This is a post I’ve been meaning to write since my first Wiscon experience (online) a few months ago. Wiscon has always been one of my dream cons and I’d given up on ever attending it but they made it online this year, which was really an opportunity I could not miss even though I said I was swearing off Cons. I was a lurker but I did love the many invigorating and insightful conversations I watched both through the livestream and on Discord. One of those conversations which bled into bsky (and that, I did participate in) was about the use of magic and magic systems in our fiction. There was a conversation about more structured magic systems and the numinous (I believe it was started by Sandstone) which had me nodding my head vigorously.
Very few of the fantasy books I remember reading had rigidly structured magic systems. I suppose you could consider a sort of structure in Tolkien’s fiction (but even so I feel his fiction was far more idiosyncratic and subjective in its approach to magic than many people suppose), and anything else that emulated his world-building, but I think mostly the kind of structured magic people are talking about exist in games, whether text MMORPGs (or the graphical variety), or TTRPGs etc (although as stated before, I’ve no experience of actually playing TTRPGs although I’ve peeked into a couple of rulebooks). In fiction, because of the very nature of the medium, things cannot really be successfully very structured. They appear structured in magic school or magic mentorship kinds of setups, no doubt. I did read some door-stopper fantasies in my teen-hood which did seem to operate on rules (Zelazny’s Chronicles of Amber, some of the novels written by the authorial team behind the name Jonathan Wylie, and arguably the magic systems exist in Raymond E Feist’s Krondor books) but even then there were aspects of mystery and the numinous. I suppose the most successful of those books for me were Tad Williams’s Memory, Sorrow and Thorn books. But even so, there was uncertainty baked into the more successful plots. And to me, uncertainty comes hand in hand with the numinous, and — dare I say it — the Uncanny.

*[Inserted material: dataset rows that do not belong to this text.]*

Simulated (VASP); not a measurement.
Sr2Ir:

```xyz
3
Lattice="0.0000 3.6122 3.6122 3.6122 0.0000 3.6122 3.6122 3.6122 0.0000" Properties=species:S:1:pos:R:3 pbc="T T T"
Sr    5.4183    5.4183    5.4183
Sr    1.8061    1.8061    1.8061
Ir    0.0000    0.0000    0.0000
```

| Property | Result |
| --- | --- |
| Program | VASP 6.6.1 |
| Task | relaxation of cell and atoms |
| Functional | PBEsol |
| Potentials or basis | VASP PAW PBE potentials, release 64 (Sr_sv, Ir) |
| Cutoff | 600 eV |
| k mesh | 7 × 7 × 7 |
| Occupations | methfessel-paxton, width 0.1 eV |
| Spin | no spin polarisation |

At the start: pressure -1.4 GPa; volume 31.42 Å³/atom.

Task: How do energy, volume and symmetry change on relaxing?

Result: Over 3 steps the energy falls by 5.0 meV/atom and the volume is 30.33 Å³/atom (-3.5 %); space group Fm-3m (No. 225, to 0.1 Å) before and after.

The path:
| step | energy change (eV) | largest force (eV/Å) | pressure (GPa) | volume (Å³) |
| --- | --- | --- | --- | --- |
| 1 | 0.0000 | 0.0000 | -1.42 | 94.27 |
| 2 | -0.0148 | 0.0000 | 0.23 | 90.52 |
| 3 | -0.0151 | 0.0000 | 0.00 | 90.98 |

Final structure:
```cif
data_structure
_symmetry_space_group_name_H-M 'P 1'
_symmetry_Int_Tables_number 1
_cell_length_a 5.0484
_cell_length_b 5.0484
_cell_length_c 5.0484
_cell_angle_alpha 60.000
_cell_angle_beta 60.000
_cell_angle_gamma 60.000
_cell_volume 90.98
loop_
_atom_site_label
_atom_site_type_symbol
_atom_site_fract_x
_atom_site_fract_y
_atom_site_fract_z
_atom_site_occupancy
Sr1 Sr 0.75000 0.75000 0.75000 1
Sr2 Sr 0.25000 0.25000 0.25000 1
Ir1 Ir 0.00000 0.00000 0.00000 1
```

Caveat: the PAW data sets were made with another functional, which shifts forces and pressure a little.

Obviously, my favourite kinds of magic in fantasy narratives are the numinous, the ambiguous, the Uncanny, the weird, and the shiver at the base of your spine that tells you things aren’t quite as they seem. I’m thinking of George Macdonald’s Phantastes, the novels of Hafsah Faizal (I really love how she brings together an Islamic sensibility and Middle Eastern mythology into sprawling high fantasy worlds), the novels of Patricia McKillip, William Morris’s delightful fantasies, John Crowley’s Little, Big, Robin McKinley’s novels, Cecilia Dart-Thornton’s Bitterbynde Trilogy, Katherine Kerr’s Deverry Cycle, Melanie Rawn’s Dragon Prince, Dragon Star and Exiles series (I will never not pine after the unpublished third Exiles book), Tanith Lee’s glorious phantasms and many other books that continue to rock my world like those by Borges and Calvino who remain my main authorial inspirations these days.
Recently, I’ve been on a Wheel of Time re-reading kick and was musing about the whole saidar/saidin magic rules of that world — but the magic in those books also to me work because there’s a sense of tension between the magic found in Tar Valon and the magic found everywhere else in the world (from the Wisdoms, to the Women’s Circles to the Atha’an Miere). The magic works because there is still so much unexplained and mysterious even though the central magical organisation seems to dominate the world (and even so, they are under threat). I’m so intrigued by these tensions that I’m wondering if I will have the energy (after I complete publishing all of the Cantata of the Fourfold Realm books) to write a series that actually has that kind of sweep in relation to magical systems.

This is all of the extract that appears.